Verse also appeals to our craving for pattern, which is adaptive, and this helps explain why common elements of verse, like rhythm and rhyme, recur so prominently in song lyrics and rap. Yet many find literary verse aversive. I try to explain both the appeal of elements of verse taken separately and the high comprehension cost of much literary verse, where the elements combine in such rich ways that the cost can be too much for many readers to want to pay.

I argue that Shakespeare, having proved himself in drama, in tragedy, comedy and history, and in comic and tragic narrative verse, turned in the sonnets to show what he could do in verse without story. In narrative, all kinds of patterns tend to converge on the story. Without narrative, Shakespeare could proliferate patterns in other ways, not necessarily convergent, and in a kind of hide-and-seek fashion that invites endless return. Even his Sonnets, centuries before Mallarmé or Ashbery, place high demands on readers, so while they are the most successful collection of Western secular verse, few readers read them end to end. I try to account for their success and appeal and their enigmatic and forbidding aspects.

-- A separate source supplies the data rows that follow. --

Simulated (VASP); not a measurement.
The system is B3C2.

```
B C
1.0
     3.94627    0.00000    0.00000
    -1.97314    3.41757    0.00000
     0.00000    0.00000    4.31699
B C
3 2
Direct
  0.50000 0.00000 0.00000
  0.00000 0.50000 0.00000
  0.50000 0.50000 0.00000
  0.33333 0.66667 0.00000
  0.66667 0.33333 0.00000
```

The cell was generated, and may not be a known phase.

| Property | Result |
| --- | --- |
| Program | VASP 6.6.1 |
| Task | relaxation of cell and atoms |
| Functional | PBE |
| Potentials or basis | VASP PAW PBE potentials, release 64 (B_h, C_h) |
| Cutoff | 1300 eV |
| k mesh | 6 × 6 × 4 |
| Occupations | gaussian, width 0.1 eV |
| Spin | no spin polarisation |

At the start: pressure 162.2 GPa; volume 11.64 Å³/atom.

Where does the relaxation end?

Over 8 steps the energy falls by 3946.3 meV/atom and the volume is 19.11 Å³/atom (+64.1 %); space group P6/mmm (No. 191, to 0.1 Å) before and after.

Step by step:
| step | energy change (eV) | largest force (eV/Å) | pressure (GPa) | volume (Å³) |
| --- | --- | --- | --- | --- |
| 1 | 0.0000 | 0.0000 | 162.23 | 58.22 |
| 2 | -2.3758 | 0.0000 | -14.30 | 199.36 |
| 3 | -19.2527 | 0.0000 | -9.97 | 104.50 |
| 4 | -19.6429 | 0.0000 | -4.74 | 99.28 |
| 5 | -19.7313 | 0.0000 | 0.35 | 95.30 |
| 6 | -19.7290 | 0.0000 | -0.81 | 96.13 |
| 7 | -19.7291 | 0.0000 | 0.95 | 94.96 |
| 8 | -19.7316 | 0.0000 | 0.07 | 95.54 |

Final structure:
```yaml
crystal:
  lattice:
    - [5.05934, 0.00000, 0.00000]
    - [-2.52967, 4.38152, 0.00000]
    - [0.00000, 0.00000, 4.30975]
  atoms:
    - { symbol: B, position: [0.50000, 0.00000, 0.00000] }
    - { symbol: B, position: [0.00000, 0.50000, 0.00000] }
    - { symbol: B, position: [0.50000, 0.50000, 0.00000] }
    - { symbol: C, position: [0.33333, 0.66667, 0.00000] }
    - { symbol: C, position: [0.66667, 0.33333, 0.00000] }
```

But you asked “What next?” My next project is resuming a biography of philosopher of science Karl Popper. In one sense it’s a return to the sort of work I undertook in my Nabokov biography. In another sense it continues the evolutionary line: I have felt the power of Popper’s evolutionary epistemology since the 1970s. In another sense, it’s scary new territory: philosophy, physics, and much more.

TH: What is science?

BB: The best way for evolved creatures to understand the world.

Evolution could never evolve an organ of truth, it simply makes organisms good at surviving and reproducing. For that, knowing enough to cope with your immediate surroundings suffices.

Sharing the information challenge with others of your kind, pooling crucial knowledge like the presence of predators or prey, offers such benefits that many species have become social. Probably because protohumans evolved to be more and more social, we eventually developed an understanding of false belief, a recognition that we might misconstrue things if we lack access to information that others might have. That ramped up the curiosity already strongly developed among great apes.

Specialization in settled communities lets ants seek out information within a large radius from their colonies. In the same way, once agriculture—through a proto-scientific understanding of the relation between seeds and growth—created surpluses that allowed humans to become settled, we could specialize so that some could become knowledge experts. But we don’t like doubt, and we overattribute agency, so rather than accept that we don’t know, we have plugged our ignorance with explanations involving gods and spirits. We also welcome apparent confirmation, so our early sages tended to pass on an accumulation of error as well as of insight.

Systematically challenging what we think we know and racking our brains to attempt new explanations that, instead of trying to confirm, we then subject to hard tests flies in the face of many evolved dispositions. No wonder it took millennia more for science at last to establish itself. It still offers no guarantees of truth, but its complex interplay of cooperation and competition in the quest for knowledge offers limited minds the best way of discovering ideas that have a chance of truth. We test and discard both old and new ideas to the point where the best ideas left withstand any tests we can yet devise and outperform any others we have so far proposed. Not perfect, but perhaps the best platform for discovery imperfect creatures can ever construct.